Tuesday, January 5, 2010

Best Parenting Decision I've Made So Far

That may be a slight exaggeration.

However, over Christmas vacation, my eyes were opened wide to a decision I made early on regarding Aidan's sleeping habits.

From day one, I vowed that I would not allow him to become needy of me to go to sleep, that he would learn to fall asleep completely on his own without any cajoling, rocking, singing, patting, or pleading. While there have been exceptions to my firm belief in sleep independence (i.e. sickness, teething pain, travel), I have been absolutely resolute about it.

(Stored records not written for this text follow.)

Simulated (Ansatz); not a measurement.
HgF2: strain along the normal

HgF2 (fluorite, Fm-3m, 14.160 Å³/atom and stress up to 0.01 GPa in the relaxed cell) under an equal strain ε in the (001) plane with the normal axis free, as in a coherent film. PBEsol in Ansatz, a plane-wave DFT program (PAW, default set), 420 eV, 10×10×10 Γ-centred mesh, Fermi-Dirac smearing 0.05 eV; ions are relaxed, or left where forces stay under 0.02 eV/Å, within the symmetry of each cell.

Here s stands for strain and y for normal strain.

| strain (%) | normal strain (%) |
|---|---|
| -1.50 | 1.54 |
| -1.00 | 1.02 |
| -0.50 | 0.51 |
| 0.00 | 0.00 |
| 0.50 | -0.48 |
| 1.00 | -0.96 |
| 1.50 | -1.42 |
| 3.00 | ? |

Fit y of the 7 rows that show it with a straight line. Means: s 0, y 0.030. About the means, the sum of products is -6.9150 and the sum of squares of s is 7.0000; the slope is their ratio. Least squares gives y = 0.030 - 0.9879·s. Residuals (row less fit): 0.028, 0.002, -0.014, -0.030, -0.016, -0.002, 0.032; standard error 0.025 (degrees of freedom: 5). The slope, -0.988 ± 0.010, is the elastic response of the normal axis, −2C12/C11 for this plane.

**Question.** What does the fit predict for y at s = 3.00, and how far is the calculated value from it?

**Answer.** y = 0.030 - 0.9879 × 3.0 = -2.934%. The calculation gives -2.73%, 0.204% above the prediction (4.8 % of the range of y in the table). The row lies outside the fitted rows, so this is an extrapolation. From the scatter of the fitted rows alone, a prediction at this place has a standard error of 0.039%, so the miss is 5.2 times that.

Luckily, Aidan caught on quickly and at an early age he was happily putting himself to sleep. I did nothing more than lay him down in bed awake and walk right out of the room. He could fuss, talk, sing, or fall right to sleep...and he did.

Sometimes I would feel guilty for not reading the same book 6 million times over, or singing and rocking and shushing and patting, or sitting still and hardly breathing while I prayed he would close his eyes, but mostly I felt relieved. When nap time came, it was my time, and I could start enjoying it immediately. Bedtime routines were short, and once the time came, he was plopped in bed, prayed with, kissed, and wrapped in blankies.

So....over the holidays we traveled a few times and Aidan was in different places. Normally, he would continue his easy compliance about bedtime, but I stepped in a little and messed him up. The first night we were away from home, he was pretty upset about going to bed. So, in order to not have to hear any protests, I scooped him up and decided that a quick song and a few minutes of rocking would do the trick. 45 minutes later, he had finally fallen asleep lying in MY bed atop MY pillow, drooling incessantly. He only wanted ONE song to be sung OVER and OVER again and I was exhausted. This continued for 3 nights. I hated it. The first night was kinda fun, but by the second night, I was so ready to be done with it. While all the other grownups were happily enjoying each other's company, I was at the complete mercy of my child. And he didn't get any faster at falling asleep either. He would start snoring and then suddenly pop his head up and say, "ma-ma, hi". So cute, but so annoying at the same time.

The night we got home, it was cold turkey CIO (cry it out) time for Aidan. I sang him one song, plopped him in bed and listened to him cry off and on for 1 hour. It was horrible. The second night was better-20 min. and the 3rd was about 10. Tonight will be the fourth night of crying and I hope it is either for 1 min. or none. It is amazing how much relief it brings to send a happy child off to bed. I'm glad that I was able to experience just how wonderful it really is to have taught my child to go to sleep on his own.